Sanctions on payments between China and Russia have reportedly created a thriving market for middlemen.

In fact, half of all payments by Russian companies for Chinese products are now handled by intermediaries, Reuters reported Friday (April 26), citing four sources.

As the report noted, the United States Treasury has warned it could impose sanctions on entities that facilitate transactions and have asked foreign banks to increase compliance.

With that thread in mind, Reuters said, banks in China have begun scaling back their dealings with Russian businesses, which in turn are scrambling to open accounts at the only Russian lender with a Chinese branch, leading to a bottleneck.

The sources — which include trade consultants, bankers and importers and exporters — said long transaction and shipment delays have seen businesses use intermediaries in spite of steep fees and risks of shipment seizures in third countries.

“There are a lot of [Russian] businessmen who just go from bank to bank, opening current accounts,” one of the sources told Reuters. “If their payment doesn’t go through, they go to the next one.”

Another source said many companies had begun using payment agents and creating chains of temporary companies, allowing payments to be processed much more quickly.

The middlemen are legal entities from Hong Kong, Kyrgyzstan, Kazakhstan, the United Arab Emirates and other countries seen as “friendly” to Russia, the sources said, using the Kremlin’s term for nations that have not issued sanctions due to Moscow’s war on Ukraine.

The news comes as the government is seeking more authority to sanction hostile foreign powers, particularly in the digital asset space.

Earlier this month, Deputy Treasury Secretary Adewale O. Adeyemo appeared before the Senate Banking Committee to ask lawmakers for greater agency to block terrorist groups and state actors for using things like overseas cryptocurrency exchanges to finance their causes.

“Our problem is that actors are increasingly finding ways to hide their identities and move resources using virtual currency,” Adeyemo said.

These groups consistently “seek new ways to move their resources in light of the actions we are taking to cut them off from accessing the traditional financial system,” he added.

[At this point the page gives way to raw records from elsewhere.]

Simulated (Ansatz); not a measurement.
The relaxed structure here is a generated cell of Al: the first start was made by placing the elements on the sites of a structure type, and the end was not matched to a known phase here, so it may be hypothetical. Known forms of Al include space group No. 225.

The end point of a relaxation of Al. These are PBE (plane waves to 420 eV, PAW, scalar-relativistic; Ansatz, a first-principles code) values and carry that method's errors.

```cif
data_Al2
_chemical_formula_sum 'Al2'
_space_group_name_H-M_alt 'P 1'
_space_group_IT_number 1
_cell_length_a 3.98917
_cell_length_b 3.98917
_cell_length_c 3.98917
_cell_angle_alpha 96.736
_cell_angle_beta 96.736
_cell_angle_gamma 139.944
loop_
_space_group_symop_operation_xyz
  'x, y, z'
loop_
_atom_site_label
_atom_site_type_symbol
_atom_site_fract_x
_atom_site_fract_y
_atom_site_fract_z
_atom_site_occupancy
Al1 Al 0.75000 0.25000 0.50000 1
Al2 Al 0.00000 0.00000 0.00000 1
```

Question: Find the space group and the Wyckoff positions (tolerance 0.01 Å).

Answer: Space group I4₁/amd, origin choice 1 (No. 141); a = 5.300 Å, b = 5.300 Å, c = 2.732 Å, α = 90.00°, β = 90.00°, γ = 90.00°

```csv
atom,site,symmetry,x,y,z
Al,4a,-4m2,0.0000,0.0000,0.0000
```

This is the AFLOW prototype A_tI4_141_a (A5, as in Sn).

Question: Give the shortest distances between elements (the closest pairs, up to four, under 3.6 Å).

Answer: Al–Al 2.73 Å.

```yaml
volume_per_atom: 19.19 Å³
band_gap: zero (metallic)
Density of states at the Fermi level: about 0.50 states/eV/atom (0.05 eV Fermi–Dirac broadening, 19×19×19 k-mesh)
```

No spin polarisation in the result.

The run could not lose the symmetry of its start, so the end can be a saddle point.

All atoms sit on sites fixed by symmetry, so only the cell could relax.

And in March, the Treasury Department’s Office of Foreign Assets Control (OFAC) accused 13 Russia-linked FinTechs of using cryptocurrency to get around U.S. sanctions.

“Russia is increasingly turning to alternative payment mechanisms to circumvent U.S. sanctions and continue to fund its war against Ukraine,” Brian Nelson, under secretary of the U.S. Treasury for terrorism and financial intelligence, said at the time.